Korean K-pop band on 70s vintage television

Arts

Seoul train

The global music phenomenon that is K-pop caught the eye of Crystal Anderson, W’92, an expert on Afro-Asian cultural interaction.

Crystal Anderson was barely exhaling after the publication of her first book when her mentor sprang an unexpected question: What’s your second book going to be about? “What second book?” Anderson replied. “That’s it. I’m a one-book person.”

Well, Anderson was wrong, and her mentor was right. But who can blame her? Like hundreds of millions of fans, Anderson just couldn’t resist the power of K-pop.

Anderson, who is affiliate faculty in Korean studies at George Mason University, is a scholar of East Asian culture. Her first book was about cultural and political exchanges between African Americans, Asian Americans, and Asians in recent decades.

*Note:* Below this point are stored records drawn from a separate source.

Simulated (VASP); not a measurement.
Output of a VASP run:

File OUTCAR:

She’s also a pop culture consumer. K-pop — as the mega-industry of Korean pop music is familiarly known — came into her life via a Netflix algorithm. It introduced her to a Korean drama, and a friend of a friend happened to mention that one of its lead actors was a K-pop star. That offhand comment sent her down a rabbit hole from which she still hasn’t emerged.

K-pop acts range from soul balladeers to rappers, their songs performed largely in Korean and exploring the teenage angst and love pangs of its artists and audiences of every age. Tightly choreographed boy and girl pop groups dominate the scene — think BTS, who have crossed over to the U.S. in recent years. The inspiration that K-pop draws from African American pop forms like R&B, funk, soul, and hip-hop suffuses the genre, from its vocals and instrumentation to its choreography and its artists’ sense of style.

Psy and MC Hammer perform at the 2012 AMA awards

So when Anderson saw K-pop superstar Psy segue from his global hit "Gangnam Style” into a duet of “2 Legit 2 Quit” alongside American rapper MC Hammer at the 2012 American Music Awards, it made perfect sense to her.

What surprised her was that no one in academic circles seemed to have noticed the cultural crossover. K-pop fans certainly had. Social media and websites were full of their chatter about various American influences from Michael Jackson to Aretha Franklin and Usher. Eventually, Anderson couldn’t take the knowledge gap, so she did what she said she wouldn’t. She wrote her second book — the one she had been waiting for someone else to write.

The result is Soul in Seoul, which examines how K-pop and Korean hip-hop draw on and expand African American pop music influences. She also provides a history of K-pop. For Americans, it might seem like the genre just dropped from the sky a few years ago with the arrival of BTS, but “BTS was 20-plus years in the making,” she said.

One of the things she left out — it’s a sense she has, not a fully formed academic argument — has to do with why African American music resonates with Koreans. She believes it stems from the country’s history of colonization by regional powers, the omnipresent influence of American foreign policy, and Koreans’ experiences in America, particularly during times such as the L.A. riot in 1992.

“There are a lot of similarities between the way Korean people feel and the emotional meaning you get out of a lot of R&B,” she said. Korean artists “draw on elements of Black popular culture but use them to address their own realities.”